Pig iron is a metal produced from iron ore in a blast furnace. It is 92% iron and 3% carbon and also contains small amounts of manganese, silicone, phosphorus, sulfur and other impurities. Pig iron is further refined in a furnace and converted into steel. The name comes from the piglike shape of the troughs which the molten iron was poured into.

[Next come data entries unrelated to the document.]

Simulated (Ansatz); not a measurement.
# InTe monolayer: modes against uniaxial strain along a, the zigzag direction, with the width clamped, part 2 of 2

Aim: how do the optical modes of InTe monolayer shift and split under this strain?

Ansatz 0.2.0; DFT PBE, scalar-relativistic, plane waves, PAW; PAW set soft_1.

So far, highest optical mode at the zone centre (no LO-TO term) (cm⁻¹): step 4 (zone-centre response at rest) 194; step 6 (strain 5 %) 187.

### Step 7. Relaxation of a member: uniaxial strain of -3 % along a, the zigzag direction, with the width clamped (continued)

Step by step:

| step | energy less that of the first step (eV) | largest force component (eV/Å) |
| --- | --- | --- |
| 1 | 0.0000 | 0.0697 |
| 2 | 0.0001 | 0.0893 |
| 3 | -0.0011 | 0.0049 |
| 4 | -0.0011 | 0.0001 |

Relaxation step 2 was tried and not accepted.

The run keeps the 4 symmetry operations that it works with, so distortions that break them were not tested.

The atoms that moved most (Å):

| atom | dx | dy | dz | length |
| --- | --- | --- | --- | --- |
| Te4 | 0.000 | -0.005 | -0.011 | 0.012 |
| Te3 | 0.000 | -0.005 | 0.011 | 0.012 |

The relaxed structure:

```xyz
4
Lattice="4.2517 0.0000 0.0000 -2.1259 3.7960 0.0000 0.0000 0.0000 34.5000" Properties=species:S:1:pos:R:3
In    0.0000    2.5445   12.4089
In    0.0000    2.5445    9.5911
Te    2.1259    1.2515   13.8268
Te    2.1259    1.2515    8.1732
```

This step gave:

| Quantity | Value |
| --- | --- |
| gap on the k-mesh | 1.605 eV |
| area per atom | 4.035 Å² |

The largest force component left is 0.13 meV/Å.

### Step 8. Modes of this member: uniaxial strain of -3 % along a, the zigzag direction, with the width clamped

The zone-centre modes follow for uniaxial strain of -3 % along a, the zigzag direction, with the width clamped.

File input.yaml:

Cold Duck is a sparkling wine first made in 1937 by Harold Borgman, a Detroit winery owner. It was a mixture of Mosel wine, Rhine wine and champagne, seasoned with mint and lemon. It was called Kaltes Ende ("cold end" in German) but over the years so many people mispronounced it as Kalte Ente, the name of the wine became the American translation of Kalte Ente: "Cold Duck."

Aaron Spelling (1923-2006) was the producer of Charlie's Angels, Charmed, Dynasty, The Love Boat, The Rookies, The Mod Squad, Beverly Hills 90210, Jane's House, Sunset Beach, 7th Heaven and The San Pedro Beach Bums. Whew! From 1953 to 1964, he was married to Carolyn Jones, who was most famous as Morticia Addams on The Addams Family.

Today's puzzle included some relatively obscure names: ENZI ("Longtime Wyoming senator Mike"), EHLE ("Jennifer of Zero Dark Thirty"), ORSER ("Brian who has coached two Olympic skating gold medalists") and AVA ("Director DuVernay" -- at least the clue was something besides the much overused clue "Actress Gardner"). "Spunkmeyer of cookie fame" is OTIS -- and I'm guessing that most of us are more familiar with the name of Otis Spunkmeyer than those four previous names.

And thus ends the discussion of today's puzzle. Perhaps you were expecting more -- but that's the way the cookie crumbles.